I’m really happy to be Kickstarting a new project. Starting next week, you’ll be able to back:
Five Seven Five
examinations of the
Which is a project I undertook specifically to play around with both haiku and one of those nifty artificial intelligence art generators.
The concept came about in a bit of a flash: write haiku and use those haiku as prompts for the AI. Like most creatives these days, my newsfeeds and social media channels are filled with noise about the AI movement. So my brain was already thinking a lot about AI art and AI text generators and whatnot. I was also thinking about the Kickstarter 100 program, which is a really fun promotional process they run. The final domino fell as I was looking at past notes and saw reference to a little haiku I wrote back in the day.
Let’s see what the AI generator will do if we use haiku as prompts.
It was massive fun, made even better when I decided that all my haiku would be focused (naturally) on science fictional concepts.
The result is both beautiful and interesting, regardless of whether you look at it on a device, or in paperback or hardback—all of which will be available through the project (or simply through pr-order on various retailer sites soon).
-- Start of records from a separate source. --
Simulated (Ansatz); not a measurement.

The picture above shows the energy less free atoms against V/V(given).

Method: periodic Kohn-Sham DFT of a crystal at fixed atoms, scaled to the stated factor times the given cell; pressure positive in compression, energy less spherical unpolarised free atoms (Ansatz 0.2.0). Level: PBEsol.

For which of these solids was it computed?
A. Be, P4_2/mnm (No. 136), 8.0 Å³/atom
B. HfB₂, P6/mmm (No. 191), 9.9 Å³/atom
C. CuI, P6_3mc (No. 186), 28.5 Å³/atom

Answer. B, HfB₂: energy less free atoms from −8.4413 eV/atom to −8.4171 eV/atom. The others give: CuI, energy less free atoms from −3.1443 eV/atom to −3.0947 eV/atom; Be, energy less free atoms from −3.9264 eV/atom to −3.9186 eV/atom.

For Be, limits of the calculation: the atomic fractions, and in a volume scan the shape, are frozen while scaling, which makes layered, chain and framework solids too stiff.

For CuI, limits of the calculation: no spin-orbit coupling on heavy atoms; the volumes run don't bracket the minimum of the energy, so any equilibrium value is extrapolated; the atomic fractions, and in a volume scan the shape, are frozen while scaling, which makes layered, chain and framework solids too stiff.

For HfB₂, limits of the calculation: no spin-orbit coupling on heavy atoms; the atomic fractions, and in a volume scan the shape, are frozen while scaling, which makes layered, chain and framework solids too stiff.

I’m not sure where to put it in context of the larger conversation around the use of AI in creative pursuits. The collaborative nature of the project was interesting to me. What could the AI create with what can sometimes be opaque inputs? How would those outputs change my writing? Is there peanut butter in my chocolate, or is that chocolate in my peanut butter? In process, I found it even more interesting to think through the selection of art from the options the AI generated. Sometimes the haiku was so dense the AI had no clue. In those cases I found it tantalizing to decide how to add enough information to get something that worked to illustrate the actual concept behind the text but constraining it enough that the output was still surprising.
To me, anyway.
Because it may or may not be relevant to some, I should note that at no time did I use any artists’ name in the generation of the artwork. This book is, of course, about the use of AI in the creative process—meaning its entire conceit is to see what happens when we use AI art in the state is was in late 2022. I’m not insensitive to visual artists’ concerns and angst over the use of their work in training these systems. I’ve written earlier on how I expect the world to go, but who the heck am I, right? Anyone who says they know beyond doubt what the future will bring in this area is probably misguided. My intention was not to create work anyone else would do, but to leave the AI free to roam inside the words of the haiku itself.
The project was amazing fun, though. I’ve got a paperback proof sitting on my desk as I type, and I’ve got to say that of all the proofs I’ve ever gotten, this is the one I keep going back to simply to enjoy. Some of that may be reiterated in the fact that Lisa got so interested in Five Seven Five as the read through it, she wrote me an unrequested Foreword, which I immediately included.
Hopefully, you’ll find it just as interesting!